I have a DynamoDB table with many attributes and a global_secondary_index defined on one of them. This table contains millions of items, and I need to do a query which on SQL would be something like: Select * from table where field1 is IN (value1,..., valuen). field1 is the indexed one.
Note:
- I have 10k value to check in the IN
- I don't want to scan the table, but use the global secondary index
So far I have not been able to find any easy way to do that, either via DynamoDB AWS console or via the AWS programmatic API.
I have noticed that PartiQL offers such syntax, and I am curious if it does a table scan under the hood or just fetch the items one by one. (Anyway, PartiQL is currently not available for me)
As a workaround, I did a script to return the items one by one.
I have read such post, which does not help here: Querying DynamoDB with a partition key and list of specific sort keys
Finally I would also be curious to understand possibly why such feature does not exist natively (what are the technical constraints if any)?
Thanks
The way PartQL would do the following
Is simply that behind the scenes it basically ends up as two queries to DDB.
I can't find any documented limit with a quick search, but I suspect that 10K values would be outside that limit.

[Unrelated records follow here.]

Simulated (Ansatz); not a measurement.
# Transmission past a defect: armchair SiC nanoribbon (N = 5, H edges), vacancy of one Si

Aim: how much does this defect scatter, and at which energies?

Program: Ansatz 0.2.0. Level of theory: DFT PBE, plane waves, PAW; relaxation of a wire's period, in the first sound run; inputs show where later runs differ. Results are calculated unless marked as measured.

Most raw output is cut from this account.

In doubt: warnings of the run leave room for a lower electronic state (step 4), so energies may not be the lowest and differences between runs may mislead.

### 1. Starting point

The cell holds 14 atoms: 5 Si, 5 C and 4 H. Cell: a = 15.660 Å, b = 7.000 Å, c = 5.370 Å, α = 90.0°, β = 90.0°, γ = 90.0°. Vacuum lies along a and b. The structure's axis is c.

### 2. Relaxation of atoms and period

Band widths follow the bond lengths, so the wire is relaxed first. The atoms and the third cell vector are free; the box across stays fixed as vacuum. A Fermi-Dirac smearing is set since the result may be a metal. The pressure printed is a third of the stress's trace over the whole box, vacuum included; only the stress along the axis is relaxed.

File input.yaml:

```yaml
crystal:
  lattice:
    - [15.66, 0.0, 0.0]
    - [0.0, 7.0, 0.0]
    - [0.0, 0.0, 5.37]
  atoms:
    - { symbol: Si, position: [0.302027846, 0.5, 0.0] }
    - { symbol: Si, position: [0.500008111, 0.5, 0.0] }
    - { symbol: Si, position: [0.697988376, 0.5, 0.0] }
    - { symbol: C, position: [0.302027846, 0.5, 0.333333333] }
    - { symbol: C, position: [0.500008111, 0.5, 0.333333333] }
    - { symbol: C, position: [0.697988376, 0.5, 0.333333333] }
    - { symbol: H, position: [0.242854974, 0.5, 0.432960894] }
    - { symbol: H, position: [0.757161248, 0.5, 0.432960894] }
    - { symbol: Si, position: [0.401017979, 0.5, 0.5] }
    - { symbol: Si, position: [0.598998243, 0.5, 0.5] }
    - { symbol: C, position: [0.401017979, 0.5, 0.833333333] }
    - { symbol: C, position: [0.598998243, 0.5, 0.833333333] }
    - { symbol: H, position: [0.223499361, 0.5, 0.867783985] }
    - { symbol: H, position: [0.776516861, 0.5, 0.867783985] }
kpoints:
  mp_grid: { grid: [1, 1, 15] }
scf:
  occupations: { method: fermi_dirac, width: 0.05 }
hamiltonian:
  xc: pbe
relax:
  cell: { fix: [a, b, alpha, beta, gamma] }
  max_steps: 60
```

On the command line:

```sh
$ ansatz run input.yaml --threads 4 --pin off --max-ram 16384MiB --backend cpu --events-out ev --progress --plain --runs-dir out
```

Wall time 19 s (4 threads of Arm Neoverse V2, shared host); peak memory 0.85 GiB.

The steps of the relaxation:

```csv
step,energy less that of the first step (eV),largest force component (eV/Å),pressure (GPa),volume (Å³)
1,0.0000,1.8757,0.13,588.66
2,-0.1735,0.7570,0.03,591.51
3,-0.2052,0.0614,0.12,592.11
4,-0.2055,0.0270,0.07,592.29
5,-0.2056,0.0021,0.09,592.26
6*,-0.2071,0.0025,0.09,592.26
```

The thing to understand is that a Query in DDB can only touch 1 partition. A "table scan" is broken into individual scans of each partition; sequentially by default but can be done in parallel
Also that a GSI is basically just a separate DDB table with slightly different rules (duplicate Primary Keys allowed) than the main table.
So in short, you need to write some code that would loop through the 10K values and run a query of the GSI for each value.